This is a huge achievement, and one that we have been fighting to win for many years. This rule will protect consumers who utilize financial products like credit cards, auto leases, check cashing services and retail banking by:

1. Preventing banks from barring consumers from joining class actions; and

2. Adding transparency to the arbitration process, by publishing arbitration claims and outcomes.

While the CFPB’s rule does not outlaw forced arbitration completely, allowing consumers to form class actions is nonetheless a huge victory. Unfortunately, many companies know that most consumers are unlikely to go through the hassle of individual arbitration for small offenses. This is perhaps best evidenced by a finding in the CFPB’s 3 year arbitration study, which showed that in the course of the study, only 25 consumers pursued a claim of $1,000 or less through arbitration. The net result of this phenomenon is that bad actors have been able to pocket billions in ill gotten gains wrongfully obtained from consumers, knowing that they are safe from legal action as long as consumers are prohibited from joining together to seek justice.

While allowing consumers to come together to form class actions will help them get their day in court, adding transparency to the opaque process of arbitration will prevent them from becoming victims in the first place. After the CFPB issued its $185 million enforcement action against Wells Fargo for committing approximately 3.5 million counts of identity theft, news came out that harmed consumers have been trying to sue Wells Fargo for this very practice since 2013. However, due to these “rip off clauses” that Wells Fargo buried deep in the fine print of their contracts, consumers were not only prevented from suing, but also from telling anyone about Wells Fargo's shady actions. This lack of transparency allowed Wells Fargo to continue this practice for an additional three years. If this new rule were to be enforced, bad acts like this wouldn’t be allowed to happen again.

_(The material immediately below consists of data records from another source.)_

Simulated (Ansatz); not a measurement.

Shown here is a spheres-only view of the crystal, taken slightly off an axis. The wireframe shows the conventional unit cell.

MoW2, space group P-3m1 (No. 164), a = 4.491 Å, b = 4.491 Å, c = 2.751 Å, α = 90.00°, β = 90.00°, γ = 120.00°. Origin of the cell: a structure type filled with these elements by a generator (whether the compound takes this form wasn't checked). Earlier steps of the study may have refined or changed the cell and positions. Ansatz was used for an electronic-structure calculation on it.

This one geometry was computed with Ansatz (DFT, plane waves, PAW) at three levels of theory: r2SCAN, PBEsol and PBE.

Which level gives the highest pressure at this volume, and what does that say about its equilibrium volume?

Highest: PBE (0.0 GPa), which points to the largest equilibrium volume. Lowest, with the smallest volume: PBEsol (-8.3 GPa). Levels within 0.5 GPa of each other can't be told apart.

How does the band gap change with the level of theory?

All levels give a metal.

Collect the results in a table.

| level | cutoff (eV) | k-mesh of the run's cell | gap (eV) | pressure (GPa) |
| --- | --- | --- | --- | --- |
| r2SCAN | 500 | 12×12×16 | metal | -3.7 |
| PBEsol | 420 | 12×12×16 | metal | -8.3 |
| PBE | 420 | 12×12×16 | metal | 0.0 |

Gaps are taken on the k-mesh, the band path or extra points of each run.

The Wells Fargo example shows the critical importance of transparency in our legal system. It also rebuts a key industry argument in favor of forced arbitration. Wall Street executives often argue that arbitration saves consumers money and that class actions only benefit plaintiffs’ lawyers. In the Wells Fargo example, of the millions of account frauds, only 215 consumers pursued forced arbitration claims since 2009. Of those 215 claims, only 7 consumers received a settlement from Wells Fargo in spite of the clear evidence of wrongdoing by the bank. This example illustrates how arbitrators, who depend on the bank for repeat business, too often side against the consumer.

This is one reason why Wall Street and their allies in Congress are falling over themselves to try to roll back this important consumer protection. Wall Street knows that forced arbitration allows them to operate above the law. Rip off clauses snuck into the fine print of contracts allow banks to charge consumers illegal fees knowing full well that without the right to form a class action, consumers have no cost-effective way to fight back.

While Wall Street and their allies in Congress know that this rule will greatly diminish their ability to get away with fraud, consumers of all political stripes support this protection. The Pew Charitable Trusts found that 90 percent of consumers want their right to a class action restored and a recent poll found that a majority of both Republicans, Democrats, and Independents all support the implementation of CFPB’s arbitration rule. 

In 2008, Congress specifically instructed the CFPB to look into the practice of forced arbitration and take action to curtail the practice if necessary. This week, the CFPB did just that. However, in spite of all the research and evidence that documents the abuse of this practice, many members of Congress wish to undo the work of the CFPB and remove the protections that an overwhelming majority of Americans support. We do not take these threats lightly. At NCL, we will continue to do all we can to ensure that these protections are not taken away from consumers by members of Congress more loyal to Wall Street than the citizens who elected them.